OK writes:

imageIn a recent paper "The black thread and other repairs?", linked recently on shroudcom, Pam Moon considers the matter of a dark thread visible on the photo.

I just would like to remind similar things have been reported for a long time. They may clarify the issue. First in a paper Joseph G. Marino, Edwin J.Prior, Chronological History of the Evidence for the Anomalous Nature of the C-14 Sample Area of the Shroud of Turin have  a following note:

Entry: #17
Date: 1996
Data Category: Evidence of anomalous nature of C-14 corner and C-14 aspects
Evidence: Even though Riggi had given assurances that the excised C-14 samples given to the
labs were free of foreign threads, The University of Arizona, one of the laboratories that
performed the Shroud C-14 dating, documented both red silk and blue satin in its sample.
Source: Petrosillo, Orazio and Marinelli, Emanuela. The Enigma of the Shroud: A Challenge
to Science. San Gwann, Malta: Publishers Enterprises Group, 1996, pg. 86.

It has been also mentioned in Marinelli’s paper from the Valencia conference:

In Tucson a thread of red silk and blue fibers were found on the sample238 which points to the Sox as original source of information 238 D. SOX, How an age of mystery ended, in The Times, October 15, 1988, p. 36.
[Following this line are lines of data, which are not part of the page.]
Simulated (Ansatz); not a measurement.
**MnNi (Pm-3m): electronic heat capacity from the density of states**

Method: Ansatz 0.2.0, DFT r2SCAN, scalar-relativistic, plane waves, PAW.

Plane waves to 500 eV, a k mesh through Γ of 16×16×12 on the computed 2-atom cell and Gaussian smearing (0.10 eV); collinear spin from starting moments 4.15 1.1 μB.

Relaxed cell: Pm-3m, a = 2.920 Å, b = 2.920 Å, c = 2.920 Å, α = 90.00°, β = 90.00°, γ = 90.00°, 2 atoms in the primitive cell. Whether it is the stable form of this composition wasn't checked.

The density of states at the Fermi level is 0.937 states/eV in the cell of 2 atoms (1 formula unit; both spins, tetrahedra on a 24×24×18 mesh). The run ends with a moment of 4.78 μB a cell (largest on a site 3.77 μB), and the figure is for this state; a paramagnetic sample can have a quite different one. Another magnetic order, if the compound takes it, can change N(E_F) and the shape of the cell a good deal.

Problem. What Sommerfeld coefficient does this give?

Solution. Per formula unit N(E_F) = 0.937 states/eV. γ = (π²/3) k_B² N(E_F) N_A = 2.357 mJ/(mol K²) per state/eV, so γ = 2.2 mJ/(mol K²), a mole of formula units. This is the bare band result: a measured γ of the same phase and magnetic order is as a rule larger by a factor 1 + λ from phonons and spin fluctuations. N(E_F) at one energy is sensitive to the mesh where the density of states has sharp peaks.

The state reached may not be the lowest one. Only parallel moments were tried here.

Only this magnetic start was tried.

According to the scheme from Ian Wilson’s 1998 The Blood and the Shroud (scan here, published by Stephen E. Jones on his blog). According to the scheme there was blue surrounding frame sewn onto Shroud by Princess Clotilde, 1868 nearby, as well as her stitching on the edge of radiocarbon sample. I presume she is the main suspect for leaving such dark threads in the radiocarbon sample. I don’t know whether that means she made some manipulations in the radiocarbon sample. It may indicate towards this direction, as well as those traces might have been accidentally left there during her work on the Shroud.